For the capture of a few worthless yards of mud the attack resulted in 58 officers and 1278 men being gassed or wounded. During its sixteen days in the line, from 2nd to 18th August, the Division suffered the total loss of 144 officers and 3,441 men either killed, wounded or missing.
The 16th (Irish) Division suffered grievously also, and together the two division suffered about 7,800 casualties - amounting to perhaps 50% of their original numbers. However, the efforts and sacrifices of the men were not enough for 5th Army's Commanding General; for Haig confided to his diary that Gough, 'was not pleased with the action of the Irish divisions .... They seemed to have gone forward but failed to keep what they had won .... The men are Irish and apparently did not like the enemy's shelling.' 
The pitiful tragedy of "Third Ypres" continued its bloody course until, on 4th November, the battle ended when the Canadians captured the muddy mound which had once been the village of Passchendaele - a name now associated irrevocably with the battle and which, perhaps, recalls more poignantly the sorrows of the men who fought there.

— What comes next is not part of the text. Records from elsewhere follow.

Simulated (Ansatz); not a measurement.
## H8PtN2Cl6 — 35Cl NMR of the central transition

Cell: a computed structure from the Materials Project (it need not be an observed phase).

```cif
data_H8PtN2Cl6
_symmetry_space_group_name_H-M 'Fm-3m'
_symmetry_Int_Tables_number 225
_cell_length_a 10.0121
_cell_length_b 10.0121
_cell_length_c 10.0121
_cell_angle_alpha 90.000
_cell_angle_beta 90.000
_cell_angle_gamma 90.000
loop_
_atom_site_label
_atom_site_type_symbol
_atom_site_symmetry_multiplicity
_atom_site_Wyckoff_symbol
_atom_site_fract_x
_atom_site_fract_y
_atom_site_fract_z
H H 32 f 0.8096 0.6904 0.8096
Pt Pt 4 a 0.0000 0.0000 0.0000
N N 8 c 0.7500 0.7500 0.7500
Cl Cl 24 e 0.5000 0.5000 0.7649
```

After Langemarck the Division was withdrawn to rest and to receive reinforcements. It did not, however, ever have the same character again for most of its original men had been lost in the everyday hazards of war, and in the Battles of The Somme, Messines, and Passchendaele. Many of the recruits which filled the empty ranks were from diverse other parts of the British Isles - often young conscripts aged about nineteen or twenty. Nevertheless, the division still had a significant part to play in many of the remaining battles and campaigns of the War such as: The Battle of Cambrai in November, 1917; the German Spring Offensive of 1918, and its advance through Belgium during the War's final hundred days.
Everywhere it fought it acquitted itself with courage and fortitude and by 11th November, 1918, nine Victoria Crosses and a multitude of other gallantry medals had been awarded to the doughty men of the 36th (Ulster ) Division.